There are only a few countries in Europe that managed to withstand the pressure and not pass into the zone of double-digit inflation.

The statistics of “Visual Capitalist” illustrate what is happening in Europe and show which countries suffer the most from inflation, and which countries maintain financial balance.

The worst situation is in Turkey, where in the last period the value of money is decreasing alarmingly. The inflation rate there reached 88.5 percent, and in the next country on the list, according to this indicator, inflation is three times lower. We are talking about Ukraine where inflation, for obvious reasons, reached 26.6%. Fuel prices there, for example, have seen an increase of over 90% this year compared to last, and so, if a liter of gasoline in 2021 was sold at a price of about 25-27 hryvnias, today it has jumped to 50-55 hryvnias.

Ukraine is followed immediately by Lithuania (23.6%), Estonia (22.5%), Latvia (21.8%) and Hungary (21.1%). These are the countries where inflation is far above the European average and hovers around 10%.

Of course, there are also good examples below or around these percentages, although very few. We are talking about Denmark and Portugal (10.1%), as well as Norway (7.5) and the absolute champion France – 6.2%. Italy and Austria are close to the European average with 11.8% and 11% respectively.

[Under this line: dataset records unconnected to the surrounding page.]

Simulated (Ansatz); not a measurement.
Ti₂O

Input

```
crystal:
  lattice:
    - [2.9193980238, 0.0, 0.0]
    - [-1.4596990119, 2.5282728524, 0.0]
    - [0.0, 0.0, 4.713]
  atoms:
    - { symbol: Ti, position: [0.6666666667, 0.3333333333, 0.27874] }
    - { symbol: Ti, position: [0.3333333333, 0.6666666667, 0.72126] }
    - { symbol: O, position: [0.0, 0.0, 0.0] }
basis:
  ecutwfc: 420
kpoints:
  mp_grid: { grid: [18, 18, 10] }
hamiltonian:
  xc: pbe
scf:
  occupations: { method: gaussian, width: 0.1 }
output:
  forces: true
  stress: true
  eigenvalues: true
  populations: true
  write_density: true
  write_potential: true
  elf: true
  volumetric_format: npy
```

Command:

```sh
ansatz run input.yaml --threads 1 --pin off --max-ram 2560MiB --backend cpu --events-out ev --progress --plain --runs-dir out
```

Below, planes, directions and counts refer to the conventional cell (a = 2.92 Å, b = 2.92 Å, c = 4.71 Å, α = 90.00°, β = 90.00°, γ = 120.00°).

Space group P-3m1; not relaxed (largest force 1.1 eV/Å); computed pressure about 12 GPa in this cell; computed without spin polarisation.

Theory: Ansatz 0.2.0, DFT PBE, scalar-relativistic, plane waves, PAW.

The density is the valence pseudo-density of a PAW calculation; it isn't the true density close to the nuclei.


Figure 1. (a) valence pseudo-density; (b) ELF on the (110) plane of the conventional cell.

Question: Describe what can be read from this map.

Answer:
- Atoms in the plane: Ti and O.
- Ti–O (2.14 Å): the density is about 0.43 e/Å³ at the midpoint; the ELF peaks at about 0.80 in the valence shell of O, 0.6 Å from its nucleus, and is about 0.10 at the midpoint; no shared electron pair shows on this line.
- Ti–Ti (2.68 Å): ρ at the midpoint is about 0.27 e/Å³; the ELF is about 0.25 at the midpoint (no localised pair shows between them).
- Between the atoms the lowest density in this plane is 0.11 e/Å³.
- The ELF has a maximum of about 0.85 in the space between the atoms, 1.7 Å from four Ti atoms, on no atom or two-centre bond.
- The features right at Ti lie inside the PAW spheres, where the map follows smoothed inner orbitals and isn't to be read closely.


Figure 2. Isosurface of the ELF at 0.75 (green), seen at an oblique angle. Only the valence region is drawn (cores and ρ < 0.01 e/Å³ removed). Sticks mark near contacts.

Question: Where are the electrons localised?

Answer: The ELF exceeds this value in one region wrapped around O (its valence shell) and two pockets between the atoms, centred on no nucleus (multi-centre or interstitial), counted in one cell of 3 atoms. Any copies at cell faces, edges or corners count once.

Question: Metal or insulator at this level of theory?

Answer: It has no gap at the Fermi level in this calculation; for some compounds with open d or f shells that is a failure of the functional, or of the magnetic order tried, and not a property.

Macedonia, on the other hand, according to the inflation rate, is at the top of the list compared to the countries of the region. In our country, as reported by the State Statistics Office, the inflation rate, measured by the increase in the cost of living, was 19.8 percent in October compared to the same month last year.

The countries in the region look better on the inflation map. In Bulgaria it is 18%, Romania can “boast” with 15.3%, Greece – between 5 and 10%, in Serbia it is about 15%, Croatia – 13.5.